When a customer of a British bank withdrew more than what was in the account, employees doggedly hounded the scofflaw.
Problem was, the customer was a dog named "Noodles," and he's no longer at the address on file at NatWest Bank in Leicestershire, Great Britain.
A dog with a bank account sounds bizarre, but Grant McDonald, a spokesman for NatWest, said his bank gets many cases of people taking out accounts in the names of their pets, "to pay for things such as vets' or kennel fees," according to the Metro newspaper.

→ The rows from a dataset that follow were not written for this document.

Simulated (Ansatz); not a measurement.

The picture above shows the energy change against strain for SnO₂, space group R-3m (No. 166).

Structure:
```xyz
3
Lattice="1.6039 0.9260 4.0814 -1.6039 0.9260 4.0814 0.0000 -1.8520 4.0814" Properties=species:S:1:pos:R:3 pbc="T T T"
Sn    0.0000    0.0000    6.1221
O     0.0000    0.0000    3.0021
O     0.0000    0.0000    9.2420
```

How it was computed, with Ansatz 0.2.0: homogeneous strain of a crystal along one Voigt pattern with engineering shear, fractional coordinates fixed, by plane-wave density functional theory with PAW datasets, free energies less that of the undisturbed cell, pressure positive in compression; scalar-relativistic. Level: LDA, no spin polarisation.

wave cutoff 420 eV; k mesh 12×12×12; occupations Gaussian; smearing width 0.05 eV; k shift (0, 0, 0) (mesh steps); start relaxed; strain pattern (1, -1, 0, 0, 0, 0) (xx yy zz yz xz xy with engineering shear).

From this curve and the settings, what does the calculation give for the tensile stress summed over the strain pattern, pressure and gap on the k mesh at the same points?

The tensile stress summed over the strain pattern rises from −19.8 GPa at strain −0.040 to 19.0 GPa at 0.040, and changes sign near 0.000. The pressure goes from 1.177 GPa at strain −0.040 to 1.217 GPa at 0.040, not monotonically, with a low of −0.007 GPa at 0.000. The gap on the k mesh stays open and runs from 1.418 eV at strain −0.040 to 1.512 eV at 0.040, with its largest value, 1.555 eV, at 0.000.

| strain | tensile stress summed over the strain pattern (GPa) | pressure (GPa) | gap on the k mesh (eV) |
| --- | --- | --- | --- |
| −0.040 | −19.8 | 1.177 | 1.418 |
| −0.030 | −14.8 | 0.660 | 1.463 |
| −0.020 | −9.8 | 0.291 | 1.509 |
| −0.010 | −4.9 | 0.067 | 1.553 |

Apparently, Noodles and his owners moved out of the abode listed on the account months ago, leaving a $10.88 overdraft fee for new tenant Rupert Chapman and Charley, his 6-year-old Labradoodle, to clean up the mess, DigitalSpy.com
The official letter left Chapman scratching his head and Charley everywhere else, according to ThisIsLeicestershire.com.
"We moved in in August and the previous people had rented and I didn't know who they were, so I thought it would be fitting to send a reply from Charley," Chapman told the paper, especially after he discovered the person asking for the overdraft fee from a dog was named "Collier."
The letter that Chapman sent in Charley's words included this piece of doggerel: "I have searched every nook and cranny in the house in an attempt to find sufficient funds to repay you. I have found four drachma and 24 pesetas behind the toilet pedestal and under the stairs. I was wondering whether this would meet your needs?"
Once bank officials got the letter, they realized they had pulled a real boner.
McDonald said that neither Chapman, nor Charley owe any money to the bank.
"This is the previous tenant's debt, so they shouldn't worry about it," he said, according to the Metro.
It's unlikely something similar could happen in the U.S., where the law requires that every person who opens a bank account show a valid form of ID, such as a driver's license or birth certificate, according to John Oxford, the Director of External Affairs at Renasant Bank in Tupelo, Miss.
"Some people set up trusts for their animals, but any correspondance would go to the person who set up the account, not the animal," Oxford told The Huffington Post. "I guess in theory you could have a paw print as a signature card but dogs do not have identification by state agencies per se."